Hanley Investment Group Real Estate Advisors, a nationally recognized real estate brokerage and advisory firm specializing in retail property sales, recently completed the second transaction in the break-up sale strategy of the 99 Cents Only-anchored Zinfandel Crossings in the Sacramento metro area. Ed Hanley explains the strategy behind the multiple-step transaction, and some of the considerations involved in this type of deal in our latest 3 CRE Q&A.

Q: How is this break-up strategy a good match for today’s investors and sellers?
A: The break-up strategy provides an opportunity to maximize value for the seller through individual sales to private, non-institutional investors. In today’s market, deals in the price range of $2 million to $5 million appeal to the largest buyer pool. Hanley Investment Group has been able to achieve cap rates approximately 100 basis points lower in break-up sale strategy executions, as compared to selling the property as a whole. We expect the demand for both single-tenant and multi-tenant pad buildings in major markets throughout the U.S. to continue to be strong, especially from the private investment community.

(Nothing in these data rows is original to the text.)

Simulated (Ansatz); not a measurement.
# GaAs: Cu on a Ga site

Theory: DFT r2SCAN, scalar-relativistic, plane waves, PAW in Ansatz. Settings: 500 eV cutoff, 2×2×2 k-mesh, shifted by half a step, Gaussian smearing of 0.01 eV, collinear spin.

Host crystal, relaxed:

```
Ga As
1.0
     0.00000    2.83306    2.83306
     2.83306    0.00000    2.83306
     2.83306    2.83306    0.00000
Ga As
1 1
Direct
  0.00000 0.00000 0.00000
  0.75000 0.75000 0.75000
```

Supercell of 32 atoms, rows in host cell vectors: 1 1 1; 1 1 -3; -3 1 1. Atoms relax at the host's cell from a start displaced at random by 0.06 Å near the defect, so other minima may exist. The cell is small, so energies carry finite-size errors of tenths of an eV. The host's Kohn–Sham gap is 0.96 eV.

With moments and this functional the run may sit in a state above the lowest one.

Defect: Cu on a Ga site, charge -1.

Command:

Q: What are some of the opportunities and challenges as compared to more traditional transactions?
A: There are many options and considerations including whether or not the property is already parcelized, and if it is parcelized, will this meet the requirements of the targeted buyers. Depending on the property strengths and sales strategy, different parcels might appeal to different types of buyers. For example, one multi-tenant retail pad building might have a large vacancy that would be perfect for a value-add investor/developer that wants to reposition a major tenant space. A new 20-year absolute triple-net lease with a corporate guarantee for a national credit tenant occupying a single-tenant retail pad building at a hard corner intersection might appeal to an investor that is looking for management-free, reliable cash flow. The challenge for some property owners is that they may not have the time to parcelize their property, or the ability to sell their shopping center in pieces due to partnership owner agreements.

Q: What are some examples of deals that Hanley Investment Group has been involved in?
A: Recently, Hanley Investment Group closed escrow on a two-tenant retail pad building occupied by Chipotle and Firehouse Crawfish restaurants, the second pad sale in the break-up play at Zinfandel Crossings located in the Sacramento metro area. The previous sale was the 99 Cents Only store and inline shop buildings totaling 54,004 square feet, which offered a great value-add opportunity. Hanley Investment Group is now marketing a five-tenant, 100% occupied retail building at the center.

Other break-up plays in process include Lake Elsinore Marketplace, a Costco-anchored shopping center in Lake Elsinore, CA; Derby Marketplace, a Target and Dillons-anchored center in Derby, KS.; Eastvale Marketplace, a Smart & Final-anchored center in Eastvale, CA.; and Highland Village, a Sprouts-anchored center in Fontana.

Last year, Hanley Investment Group completed sales of six separate pad buildings within Perris Marketplace, a Walmart-anchored shopping center in Perris, CA, which resulted in an improved value of approximately 100 basis points with an effective cap rate compared to selling the entire center as a whole.